Study abroad because it kills prejudice, encourages peace and expands opportunities. That was the essence of the messages shared by such leaders as Chief of Staff Denis McDonough at the White House Summit on Global Citizenship and Study Abroad. I was lucky enough to be invited to this event in Washington D.C. as one of the 100 most influential travel bloggers and digital media outlets. I will write another post all about the wonders of taking part in this summit (like meeting the Travel Channel's Samantha Brown and touring the White House holiday decorations). But first I want to share with you why I so strongly believe in study abroad and foreign travel.
Study abroad because it kills prejudice
As a child I loved Anne Frank: The Diary of a Young Girl. I read that book several times as a tween and teen, both for school and for personal reasons. Like millions of other readers, I fell in love with Anne. And I hated Nazis. I could not understand how a country could wreak such terror on so many millions of people.
Therefore, I thought of all Germans as bad, ironically adopting an attitude of prejudice toward an entire nation of people. Then I went to Germany at age 15 with my family during my first trip out of North America. I would observe elderly German people on the train, wondering if they had been Nazis during the war. They would smile at me and try to help my family navigate paper maps on street corners. One tiny older woman with silver hair and an armload of groceries even offered to do our family’s laundry at her house. We thanked her but refused to burden her with such a task. I could no longer lump a country of people into a category of evil. We must never forget what happened during World War II, but experiencing a culture in real life dissolves prejudices. I learned that the leaders of a country do not represent its populace as a whole.

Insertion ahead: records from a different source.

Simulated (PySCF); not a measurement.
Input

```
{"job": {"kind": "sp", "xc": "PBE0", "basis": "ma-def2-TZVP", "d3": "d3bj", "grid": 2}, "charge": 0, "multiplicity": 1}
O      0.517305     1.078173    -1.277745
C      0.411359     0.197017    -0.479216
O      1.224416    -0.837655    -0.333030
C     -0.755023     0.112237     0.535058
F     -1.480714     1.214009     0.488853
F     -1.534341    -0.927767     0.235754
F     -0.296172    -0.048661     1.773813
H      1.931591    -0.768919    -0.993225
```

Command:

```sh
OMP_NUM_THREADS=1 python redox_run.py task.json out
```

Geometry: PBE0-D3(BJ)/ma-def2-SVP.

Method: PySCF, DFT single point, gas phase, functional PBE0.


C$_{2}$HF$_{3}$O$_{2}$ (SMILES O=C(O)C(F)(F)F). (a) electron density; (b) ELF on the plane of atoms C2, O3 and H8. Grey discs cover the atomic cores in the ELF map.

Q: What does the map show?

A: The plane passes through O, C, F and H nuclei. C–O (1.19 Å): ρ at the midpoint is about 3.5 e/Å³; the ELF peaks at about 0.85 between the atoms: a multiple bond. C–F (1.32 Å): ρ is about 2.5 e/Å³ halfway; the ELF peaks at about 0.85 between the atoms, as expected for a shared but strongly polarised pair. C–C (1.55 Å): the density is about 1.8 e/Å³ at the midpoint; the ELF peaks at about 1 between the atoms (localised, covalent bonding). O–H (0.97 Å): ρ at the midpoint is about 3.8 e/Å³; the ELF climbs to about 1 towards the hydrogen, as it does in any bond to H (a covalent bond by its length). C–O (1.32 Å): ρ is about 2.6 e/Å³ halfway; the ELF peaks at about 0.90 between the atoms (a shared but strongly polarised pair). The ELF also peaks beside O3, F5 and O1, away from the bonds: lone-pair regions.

Study abroad because it encourages peace
I saw firsthand how people in other countries, while different and intriguing, truly are more similar to people from my homeland than we are dissimilar. We all coo at babies in strollers and smile at compliments and appreciate when someone makes a gesture of kindness, like holding open a door. It’s much easier to divide the world into enemies when people seem like distant caricatures instead of breathing, smiling, crying, souls struggling to find their way in the world, just like me.
Study abroad because it transforms your life
After hosting a French foreign exchange student at my family’s home in Arizona when I was in high school, I spent a month with her family in Normandy the following summer. With my limited understanding of French, it was one of the loneliest and most difficult experiences of my life. It was also one of the most rewarding and transformative, for reasons I explain here.
Study abroad because it widens your world view
This life-changing experience of living with another family in Normandy led me to study for one year in Southern France during college. It was frustrating and embarrassing for this perfectionist to fumble to learn a language so beloved by its countrymen. I often felt isolated living so far from my family, friends and the security of knowing how to behave properly in public. But it was also the most incredible time of my life. I traveled to nearly 20 countries during school breaks and in the summer that followed. I made friends from around the world, with many of whom I still keep in contact today. I learned about European history in a tangible, memorable way not possible through text books and lectures alone.
Study abroad to become immersed in another culture
I learned not only another language, but also another culture in France. I fell in love with pains au chocolat (chocolate croissants), Orangina (a bubbly orange juice), and unflavored yogurts served in thick, solid cylinders and then stirred with granulated sugar. I adopted the French habits of saying hello and goodbye whenever entering or leaving a small store (something I still do to this day), holding the door open for the person behind me (no matter how far behind they may be), and of speaking softly in public as to not cause a scene (something I unfortunately have not carried back to my life in the U.S.).
Study abroad to find connection
I slowed down from the hectic pace of America. I played a lot of cards with friends and drank an abundance of café crèmes at sidewalk cafes. (Café crème is espresso with steamed milk that locals drink only in the morning but which I drank whenever I desired, faux pas though it was). My friends hailed from France, Portugal, Italy, Ireland, England, Mozambique and from all over the U.S. I felt a greater connection to my fellow students and my adopted French town of Montpellier than I ever felt at the sprawling Arizona State University campus back home.
Study abroad to expand opportunities
When I studied abroad, I didn’t just step outside my comfort zone, I lived outside my comfort zone. Studying abroad and visiting foreign countries has formed me into the open-minded, travel-loving, dream-seeking person I am today. The greatest lesson I learned during my year overseas was that I could tackle difficult situations and not just survive, but thrive. It would have been easier to stay at home. But, oh! The things I would have missed if I had not gone. I can’t imagine who I would be today without those experiences. I certainly wouldn’t have been invited to the White House as one of the top travel bloggers in the world. That much I know.